As an editor, QCing documents for clients or your employer is just part of the job. But do you ever think about QCing items in your day-to-day life? Things like forms, applications, invitations, emails, social media posts? You really should.
A QC is a last look at a laid-out document before it is finalized. The purpose is to ensure there are no formatting errors by checking things like indents and justifies, word breaks, table and figure callouts, bold and italics, headers and footers, and page numbering. But QCs are also a last look for other major errors, such as wrong page numbers in a table of contents, typos, and URLs that link to the wrong place or don’t open. I also like to throw in steps like making sure dates, addresses, phone numbers, and spellings of people’s names are correct. For some clients or documents this is not possible. As an editor, you’re not expected to fact-check such things. However, if it’s a known client address and phone number, or a name that comes up often for a certain client (say, a board member or president), it’s good to double-check. Also, if any name or information appears more than once in a document, it should be checked for consistency.

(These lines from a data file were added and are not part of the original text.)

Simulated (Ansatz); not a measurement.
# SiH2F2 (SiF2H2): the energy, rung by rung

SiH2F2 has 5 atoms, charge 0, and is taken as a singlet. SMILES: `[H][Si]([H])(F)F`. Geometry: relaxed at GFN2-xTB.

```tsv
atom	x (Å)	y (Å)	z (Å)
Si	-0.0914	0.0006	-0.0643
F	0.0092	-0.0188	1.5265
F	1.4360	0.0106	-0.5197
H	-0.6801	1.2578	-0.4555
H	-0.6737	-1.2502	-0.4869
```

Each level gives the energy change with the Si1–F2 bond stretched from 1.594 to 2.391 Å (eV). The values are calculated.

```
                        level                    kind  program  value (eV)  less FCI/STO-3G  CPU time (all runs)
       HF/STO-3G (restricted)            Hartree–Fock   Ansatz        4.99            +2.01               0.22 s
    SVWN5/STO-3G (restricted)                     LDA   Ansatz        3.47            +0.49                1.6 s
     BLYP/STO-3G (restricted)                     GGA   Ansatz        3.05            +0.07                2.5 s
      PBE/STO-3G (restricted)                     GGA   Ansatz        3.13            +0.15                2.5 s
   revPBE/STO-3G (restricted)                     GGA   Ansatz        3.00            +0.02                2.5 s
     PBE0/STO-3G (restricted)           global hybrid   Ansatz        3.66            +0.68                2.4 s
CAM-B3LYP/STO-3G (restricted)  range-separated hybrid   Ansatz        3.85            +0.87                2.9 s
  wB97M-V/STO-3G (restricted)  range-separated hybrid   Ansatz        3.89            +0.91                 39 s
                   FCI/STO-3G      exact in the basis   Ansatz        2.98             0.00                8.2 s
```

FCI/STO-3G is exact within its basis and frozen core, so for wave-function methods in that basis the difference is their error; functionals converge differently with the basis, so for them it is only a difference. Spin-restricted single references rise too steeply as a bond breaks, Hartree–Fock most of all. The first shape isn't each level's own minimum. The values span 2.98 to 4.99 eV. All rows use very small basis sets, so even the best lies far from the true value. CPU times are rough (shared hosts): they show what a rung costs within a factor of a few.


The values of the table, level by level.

Of course, not all these steps apply to daily life. Most of us do not deal with things like references, figures, and running page heads in our correspondence. But things like dates, addresses, phone numbers, and spelling? Definitely—even for personal information, which we tend to assume we so instinctively know that we often don’t bother to double-check. But such information is also easy to make mistakes in, and hard to catch because our brains are used to just skimming over it.
For example, my aunt was once almost not let on a flight because she failed to double-check her information before she booked it: Instead of writing her first and last name, she wrote her last name twice: “Mallinoff Mallinoff.” She was eventually able to convince the airline workers that Mallinoff Mallinoff was not an actual person, and it was a simple mistake. But this was in the days before 9/11. If that had happened today, she probably would have been stuck.
Several years ago, when I first started working for an old employer, my health insurance didn’t kick in when it should have. I called the insurance company, and almost immediately after starting to review my information, the representative said, “Oh, I see the problem: You’re not an infant.” It turns out HR had put my birth date as February 12, 2010 (the then-current year), rather than 1985. I was making the call in May, so that would have meant I was three months old.
Very recently, a disaster of epic proportions was averted thanks to my QC skills. My sister, cousin, and I are hosting a bridal shower. While the majority of guests were sent evites, we sent paper invitations to those—like our grandma—who don’t use email. We got the paper invitations from an Etsy vendor, who prints your information on the invitations before mailing them to you. The vendor sent my cousin, who was ordering the invitations, a proof to review before the purchase was finalized. She emailed the proof to my sister and me for a second and third set of eyes to read it. Before I had a chance to look it over, my sister emailed back, “Everything looks great!” Good thing my cousin didn’t take her word for it. When I looked at it, I realized my sister’s phone number, which was the ONLY contact information listed for the RSVP, was wrong.
I’ll admit, I’d been the one who emailed my cousin all the information to put on the invitation. As all of us do, I only half-heartedly skimmed over it before emailing it, because I figured there’s no way I could have gotten any of the information wrong. It was only in that last pass—when I consciously got myself into QC mode—that I realized I’d typed in my own sister’s phone number wrong. Since then, I make sure to get my QC on before I send or fill anything out.